Tag: crime

  • GMercyU Unveils Crime Scene House for Student Investigations

    GMercyU Unveils Crime Scene House for Student Investigations

    Inside an unoccupied house, a student gingerly pushes open a creaky door and takes a wary step into a dark room—only to find the walls completely splattered with blood.

    It sounds like the cliché climax in a horror movie, but for students in the criminal justice program at Gwynedd Mercy University, it’s a regular class assignment.

    This fall, Gwynedd Mercy unveiled a new Crime Scene House, a three-story home that features various staged rooms for experiential learning in forensic science. Students now have a space for simulated criminal investigations, with each room configured to resemble a different crime scene they might encounter, including the blood spatter room.

    Gwynedd Mercy is one of a dozen-plus colleges across the country that turn houses into mock crime scenes; West Virginia University claims the title for largest hands-on training complex in the U.S., boasting four crime scene houses, a vehicle processing garage, a ballistics test center and designated grounds for excavation.

    The not-so-haunted houses are designed to give students a safe, supervised space to immerse themselves in a crime scene. Plus, it’s a great enrollment draw for students who get a thrill out of murder mysteries.
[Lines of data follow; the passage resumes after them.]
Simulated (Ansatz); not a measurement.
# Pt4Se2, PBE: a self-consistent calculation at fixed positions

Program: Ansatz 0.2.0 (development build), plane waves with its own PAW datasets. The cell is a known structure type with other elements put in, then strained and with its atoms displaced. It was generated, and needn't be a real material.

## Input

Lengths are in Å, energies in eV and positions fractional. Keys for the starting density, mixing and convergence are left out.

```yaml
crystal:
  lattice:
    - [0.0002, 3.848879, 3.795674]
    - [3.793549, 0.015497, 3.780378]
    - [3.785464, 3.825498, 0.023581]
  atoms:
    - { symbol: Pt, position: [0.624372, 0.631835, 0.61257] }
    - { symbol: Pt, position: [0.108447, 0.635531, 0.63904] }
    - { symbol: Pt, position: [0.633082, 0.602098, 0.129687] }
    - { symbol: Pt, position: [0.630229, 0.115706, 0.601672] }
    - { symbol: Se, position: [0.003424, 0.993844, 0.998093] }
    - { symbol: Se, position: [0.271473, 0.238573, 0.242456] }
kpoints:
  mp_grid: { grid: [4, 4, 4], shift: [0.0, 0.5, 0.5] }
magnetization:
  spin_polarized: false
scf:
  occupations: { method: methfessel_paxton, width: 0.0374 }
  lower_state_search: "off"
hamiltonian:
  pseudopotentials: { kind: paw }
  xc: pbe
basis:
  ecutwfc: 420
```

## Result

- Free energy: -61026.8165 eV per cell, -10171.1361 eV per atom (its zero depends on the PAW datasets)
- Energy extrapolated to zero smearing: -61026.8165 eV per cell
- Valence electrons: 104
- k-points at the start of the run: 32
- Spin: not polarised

    “We’re very excited about the opportunity to have students come into our program and learn the how-to, so then they walk out of here and they say, ‘This is what I want to do,’” said Patrick McGrain, associate professor of criminal justice and the program director at Gwynedd Mercy. “It really is for the benefit of creating a more professional law enforcement community.”

    From convent to crime scene: McGrain and university leaders aspired to open a crime scene house on campus for years. In July, the dream became a reality when the Catholic university’s administrators identified an older building that used to house the Sisters of Mercy. The building was in disarray, and when McGrain was offered the opportunity to revamp it for students, he jumped at the chance.

    The Crime Scene House holds a variety of staged rooms to practice different investigations including a kitchen, a bathroom, two bedrooms and an office. In addition, the house features spaces for other simulated experiences, including an interrogation room, an evidence area to analyze fingerprints and a model “flophouse,” or a low-rent motel room used for drugs. And of course, the blood spatter room.

    “We’re going to teach students how to analyze blood splatter, the analysis of the trajectory,” McGrain said.

    Every element of the house is available for students to manipulate and investigate, even the flooring.

    “We have carpet laid down that they cut out pieces, use luminol and then take it over to the lab, well, what is it that we have?” McGrain explained. “Is it feces, it is urine, is it semen, is it blood? What is it that we’re looking at and what do you think happened in this room?”

    Faculty can track students’ progress solving the investigations through cameras mounted in each of the rooms.

    While the home at times may resemble an escape room, with CCTV cameras and a mystery to solve, “the only person locked in is the one who’s been kidnapped, and that’s been planned, and it’s a dummy,” McGrain said.

    The university allocated a small budget for furniture, but a significant number of items came directly from campus community members, who donated household items or clothing.

    “I even had two students who found a couch on the side of the road, grabbed it, put it in their trunk and brought it in,” McGrain said. “It is now the couch that sits in the living room.”

    Because the house is designed to be ransacked and torn up by “criminals,” the university also keeps backup furniture and wall decor.

    “If we want to break something, if we need to tear something, we do,” McGrain said. “The hands-on learning knows no limits.”

    Experiential learning: Other academic programs, including nursing, psychology and social work, have simulation labs integrated into the curriculum to allow students to practice their skills. In the same way, the house gives criminal justice students a chance to gain career skills.

    Before the Crime Scene House was established, Gwynedd Mercy faculty would set up a classroom to resemble the crime scene.

    “It’s not nearly as detailed,” McGrain said. “You don’t have the furniture. You don’t have the fake drugs or guns.”

    The facility has also served as a resource for law enforcement to train new detectives on how to use tech tools, such as digital photography and indoor drones.

    Jerome Mathew, a junior criminal justice student, said having the Crime Scene House is a game-changer—especially for getting incoming students amped about studying criminal justice.

    “They were really thrilled about seeing all the different fake drugs, money, different rooms, the cameras and how monitored everything was,” Mathew said.

    Gwynedd Mercy has plans to grow the criminal science major and launch a forensic science minor. The Crime Scene House will be an integral piece of that, McGrain said. “We’re expecting to see a spike in applications and a spike in admissions.”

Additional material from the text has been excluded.